The minutes suggested the central bank will remain on a tightening path
Wall Street stocks came off session lows but finished lower overnight as investors digested minutes of the Federal Reserve’s July meeting. The document indicated policy makers were prepared to keep lifting rates but some policymakers were wary of overdoing tightening. In general, the minutes suggested the central bank will remain on a tightening path in coming months. Against this backdrop, the Dow Jones fell 0.5% to snap a five-day winning streak, the S&P 500 dropped 0.7%, and the Nasdaq Composite gave up 1.3%.
Asian stocks followed US counterparts lower on Thursday after the Fed hinted at support for more aggressive interest rate hikes. Adding to a more downbeat tone in the region, Goldman Sachs slashed its growth outlook for the Chinese economy following another weak round of data revealed earlier this week. The Shanghai Composite Index lost nearly 0.5% and the Nikkei 225 in Tokyo sank 0.96%. The Hang Seng in Hong Kong shed 1.17% while the Kospi in Seoul gave up 0.33%.
In Europe, equities were little changed at the open, struggling for direction as risk tones are looking a bit shaky now. The pan-European Stoxx 600 was fractionally lower in early deals. In his latest remarks, ECB executive board member Isabel Schnabel noted that inflation concerns before July rate hike have not been alleviated and inflation could still accelerate in the short-term. It looks like Schnabel is sending out a firm message that the central bank will look to continue with another big rate hike next month. US stock index futures are slipping marginally in early pre-market deals.

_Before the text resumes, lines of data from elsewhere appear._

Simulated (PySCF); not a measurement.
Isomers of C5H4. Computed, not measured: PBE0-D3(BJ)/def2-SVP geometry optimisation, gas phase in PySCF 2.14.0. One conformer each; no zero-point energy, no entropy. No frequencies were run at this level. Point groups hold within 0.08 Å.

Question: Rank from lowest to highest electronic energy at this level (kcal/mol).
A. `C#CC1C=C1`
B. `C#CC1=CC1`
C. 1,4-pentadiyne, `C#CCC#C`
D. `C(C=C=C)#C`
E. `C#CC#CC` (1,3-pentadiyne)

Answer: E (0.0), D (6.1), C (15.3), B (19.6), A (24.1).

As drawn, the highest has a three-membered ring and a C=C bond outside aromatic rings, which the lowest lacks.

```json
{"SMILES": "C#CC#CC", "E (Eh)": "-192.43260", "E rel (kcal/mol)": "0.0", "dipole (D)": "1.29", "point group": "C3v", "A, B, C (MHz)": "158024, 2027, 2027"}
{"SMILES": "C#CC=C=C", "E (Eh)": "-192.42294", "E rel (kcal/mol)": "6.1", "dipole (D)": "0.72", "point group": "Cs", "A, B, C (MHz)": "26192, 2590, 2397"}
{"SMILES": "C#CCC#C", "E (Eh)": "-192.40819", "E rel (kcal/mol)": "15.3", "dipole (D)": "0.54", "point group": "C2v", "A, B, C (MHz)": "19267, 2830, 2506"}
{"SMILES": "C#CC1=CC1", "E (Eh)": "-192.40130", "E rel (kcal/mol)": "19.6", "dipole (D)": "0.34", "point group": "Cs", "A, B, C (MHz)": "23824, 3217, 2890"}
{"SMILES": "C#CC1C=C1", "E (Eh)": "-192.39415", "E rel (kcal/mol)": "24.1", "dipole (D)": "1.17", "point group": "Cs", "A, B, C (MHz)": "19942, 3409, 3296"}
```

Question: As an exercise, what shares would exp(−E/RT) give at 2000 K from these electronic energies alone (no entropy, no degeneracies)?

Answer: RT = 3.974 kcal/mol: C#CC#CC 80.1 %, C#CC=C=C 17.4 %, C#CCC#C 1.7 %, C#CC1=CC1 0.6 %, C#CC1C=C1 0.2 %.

Meanwhile, the dollar is seen slightly firmer across the board, extending gains for the sixth session in a row. The USD index is approaching the 107.00 figure that capped gains earlier this month. Should the greenback overcome this barrier any time soon, the 107.45 intermediate resistance zone will come back into the market focus. Later in the day, the buck could be affected by US existing home sales and the weekly initial jobless claims data.